Top Seven Must-Do’s To Become Rich In Twenty Years From Now
Someone once told me that you can’t make a flower bloom; that it will bloom when it’s darn well ready to bloom.
And just as the flower needs nourishment and support to get to that stage of growth, so do you need nurturing and support to move through life.
That’s right. Because without knowing what you’re doing, without learning how to build your financial and personal lifestyles to suit your very soul, you live a life of drudgery and frustration.
These top seven tips will demonstrate just how to bloom in twenty years, (or sooner) and will show you how to make your life richer and more fulfilling. Frankly, I can show you how I did it, growing from zero to over a million in savings, investments, with zero debt, but I can’t help you take responsibility for your own choices. That’s up to you.
To tell you the truth, what I did twenty years ago to get to wealthy with zero debt today, I truly wish I had learned this twenty years even before that! Now I’m not complaining, but seriously, it doesn’t matter when you begin. The key is begin today, now.
It’s up to you and it’s a sure sign of independence when you take this information and actually apply it. So even though I can’t make you take responsibility for your life, I sure can encourage you to move forward in the best interests of your experience.
1. Make a plan – It’s not rocket science. A simple list of items you want to accomplish will suffice. Decide you will take your money management as something that is as important to your well-being and part of your life with as much attention and passion as eating and sleeping and sex.
2. Save money – Successful, wealthy people choose not to spend every available dollar on things, but to save and invest it in their own future. Choice is the key to success, like choosing long-term financial security over short-term consumption.
3. Buy a home – If you save up the down payment, and take out a “reasonable” mortgage that you can afford, even if the economy tanks, do it. You will have this paid off in twenty years and the feeling of home ownership is euphoric!

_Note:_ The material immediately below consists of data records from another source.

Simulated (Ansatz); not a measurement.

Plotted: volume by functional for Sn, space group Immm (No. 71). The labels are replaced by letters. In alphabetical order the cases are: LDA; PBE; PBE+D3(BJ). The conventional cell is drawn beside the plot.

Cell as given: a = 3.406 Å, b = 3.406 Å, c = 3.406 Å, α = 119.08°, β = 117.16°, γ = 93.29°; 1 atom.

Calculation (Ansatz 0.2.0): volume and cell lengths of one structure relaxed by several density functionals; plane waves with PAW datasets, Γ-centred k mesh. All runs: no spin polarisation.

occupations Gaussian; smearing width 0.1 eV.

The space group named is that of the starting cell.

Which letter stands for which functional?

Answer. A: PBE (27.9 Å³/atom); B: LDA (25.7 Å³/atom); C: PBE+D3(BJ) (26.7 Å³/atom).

4. Monitor your money attitude – If ever there was a key to financial success, it’s attitude. Statistics show that ninety-five per cent of the world’s wealth is controlled by 5 percent of the population. I read somewhere that if all the wealth in the world was collected and redistributed so that every individual on the planet had an equal portion, it would be back in the hands of its current owners within five years. Why? It’s attitude about money that makes the difference. Think about it. Do a little research on people winning a lottery. How long do they stay rich? Temporary at best. In fact, divorce, suicide and even murder has occurred because of money in the hands of people who never had it before and don’t know what to do with it. This proves that people who are not mentally and emotionally prepared to manage money, lose it very quickly.
5. Love what money can do for you – People who have attained great wealth, or the level of financial security they were determined to achieve, share a strong belief about money. They believe that their capital should work for them. I always believed money should work for me and not the other way around. If you begin to believe a portion of your income should be set aside to work for you, it will. If you are deeply in debt and spend every dollar of your income, you could use a shift about money. Your starting point is a belief that takes a long-range perspective on saving and investing. Would you be willing to invest at least 15%? Then reread tip 4 above!
6. Be consistent – Time and the magic of compound interest can make a small consistent investment into a substantial nest egg. The key is consistency, regular monthly contributions into safe investments that earn 7 to 10 percent every year if possible. Of course, interest rates fluctuate, that’s why safe means dividend paying companies only. (Just my personal experience, stay away from front and back loaded mutual funds. They suck the breathe and depth out of you!) Instead, do your due diligence. For example, if you can invest $120 a month at 10 percent return, it will grow to $159,220 in 25 years. It will also grow to more than $758,889 in 40 years. (Accumulation of $120 per month compounded at 10% per year)
7. Start now – today – Even though you may be living pay cheque to pay cheque, in debt up to your eyeballs, frustrated and disillusioned about money, I have good news. There is light at the end of the life tunnel but only if you start now. Of course, if you began building your financial plan when you started your first job or when you earned your first dollar, you wouldn’t even be reading this article. Never the less, the second best time to start is right now, with your next pay cheque.
There you have it. Not lofty enough? Look, that’s all I did to amass a million net worth over the past 2 decades. I did my homework. I spent less than I made. I invested upwards of 15% and more so I could have that nest egg that even if the economy tanked, and there was no more money from government, I would be absolutely okay.
So can you! Start early. Start now.
We all have dreams and we should have goals.
A goal is a dream with specifics. A goal has a well-defined objective and a time frame for completion. A dream is very general: “Someday we want to buy a home.” A goal is specific: “We want to buy a home in the Lake District of Edmonton in the next 2 years.” Goal setting, implementation and review are aspects of an ongoing process. Plus, you send a direct message to your subconscious to warn you if you overspend, and to feel great when you save.
There is only one way to reduce debt and secure your future. That’s taking action. But you can’t take action if you don’t know what you want to achieve. Write it down.
And remember, always tell yourself, great job!